I know what you're thinking: 'Girl Slaves Of Morgana Le Fay'? That's got to be the greatest film ever made, right? Wrong. It's almost unbearably boring - but it looks incredible, feels incredible, sounds incredible and has a great concept - it just unfolds at a moonwalking snail's pace. It also features a cast of scantily clad European lovelies doing vaguely erotic stuff like interpretive dance. Oh, and lots and lots of lesbianism. & some bondage. Thinking about it rationally, it almost seems impossible to make all this a soporific experience, but director Bruno Gantillon does just that although, to be fair to him, it was one of his early films and he was very much in the thrall of Jean Rollin, the master of erotic tedium.

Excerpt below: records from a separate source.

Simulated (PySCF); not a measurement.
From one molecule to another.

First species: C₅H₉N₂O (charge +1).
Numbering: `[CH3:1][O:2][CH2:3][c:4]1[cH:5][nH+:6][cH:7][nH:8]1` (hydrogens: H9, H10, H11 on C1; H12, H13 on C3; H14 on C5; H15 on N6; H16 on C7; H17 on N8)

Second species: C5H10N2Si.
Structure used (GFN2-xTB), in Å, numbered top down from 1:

|Nymph or Hag? The choice is yours.|
|There's an awful lot of this sort of thing, to be honest.|
The plot is fairly simple: two part time lesbians are driving across France when they stop for a bunk up in an abandoned barn. In the morning, one of the girls is gone. The other girl, desperate to find her friend, follows a creepy dwarf (the character is creepy, not the condition - I'm not Ricky Gervais) and is then magically transported across a lake to a fairy tale castle with a staff of attractive colour co-ordinated good looking young women.
|The Welcoming Committee.|
The owner is the castle is the legendary Morgana Le Fay (half sister / lover of King Arthur and ex pupil of Merlin). Merlin has taught her the secret of immortal life and eternal youth and now she offers the same to our young heroines - in exchange for them becoming part of her sapphic seraglio. If they refuse, they can be locked in a dungeon and become old and hag like, just like dozens of others who she keeps as prisoners. It seems a fairly easy choice to me, but the girls aren't going to take this ultimatum laying down...
|Morgana does her thang.|
|Gurth the Dwarf.|
'Girl Slaves' is dreamlike in many ways:hypnotically surreal (or, at least, hypnotically unreal) and, because of the lack of urgency, something that may be experienced whilst asleep. It is not the business of Friday Night Film to present perfect cinema, however: we focus instead on the fascinating, unique and, most of all, the misfiring and the flawed and, if nothing else, 'Girl Slaves Of Morgana Le Fay' is certainly that.
Oh, the music, which is particularly intriguing and beautiful throughout, is by the prodigiously gifted but ill-fated French composer, Francois de Roubaix, here using the pseudonym Cisco El Rubio. I wonder why?